Whether you agree with Henry Ford, ‘History is bunk’, or George Santayana, ‘Those who don’t learn from history are doomed to repeat it’, a paper from the Department of Economic History at Uppsala University gives an interesting perspective on the risks of introducing a Central Bank Digital Currency (CBDC).1 It looks back to when the Riksbank in Sweden decided to replace the then 28 existing unlimited liability commercial banks (ULBs) with central bank notes.

Role of a CBDC

The Bank for International Settlements (BIS), European Central Bank (ECB), Bank of England (BOE) and Riksbank have all made statements about what CBDC is and reasons to implement it. For example, in 2021 the BIS said a CBDC would be to give the public increased access to ‘the safest form of money – a claim on the central bank’.

At the same time, all were quick to make the point that a CBDC would not replace cash, but rather complement it. A CBDC is to provide the public with the possibility to make payments.

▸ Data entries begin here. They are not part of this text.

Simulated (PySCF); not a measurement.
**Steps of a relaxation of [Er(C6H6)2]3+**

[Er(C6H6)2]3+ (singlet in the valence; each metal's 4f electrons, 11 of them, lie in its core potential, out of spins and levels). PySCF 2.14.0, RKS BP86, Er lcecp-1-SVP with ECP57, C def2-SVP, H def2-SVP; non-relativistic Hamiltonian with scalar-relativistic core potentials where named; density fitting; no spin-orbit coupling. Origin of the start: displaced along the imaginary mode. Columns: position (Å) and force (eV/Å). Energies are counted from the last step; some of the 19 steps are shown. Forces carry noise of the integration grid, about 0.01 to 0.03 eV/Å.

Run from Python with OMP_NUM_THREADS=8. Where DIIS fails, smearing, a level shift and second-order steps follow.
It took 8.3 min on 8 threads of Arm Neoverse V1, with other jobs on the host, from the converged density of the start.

Whatever they may say, because any CBDC is a claim on the central bank it means that it is a reserve currency regardless of what objective is stated by the issuer (the central bank). In this paper the focus is on the issue of stability when bank money is replaced with central bank money.

Learning from history

In the past, monetary authorities have tried to seize control over commercial bank- created money by replacing bank-created money with base money. The Riksbank Act of 1897 included the objective of replacing the notes issued by the then 28 existing unlimited liability (commercial) banks (ULBs) with central bank notes.

The Head of the Board of the Riksbank referred to private banknotes in Sweden that lasted from 1831 until 1903 as a case in point, claiming that private money usually collapses. However, empirical historical record shows that these private bank notes did not end due to instability but because of the political decision to end their existence captured in the 1897 Act.

Research areas and findings

1.The economic and political discourse, including the policymakers’ visions on money and monetary systems, which led to the decision to end private banks’ note issuance.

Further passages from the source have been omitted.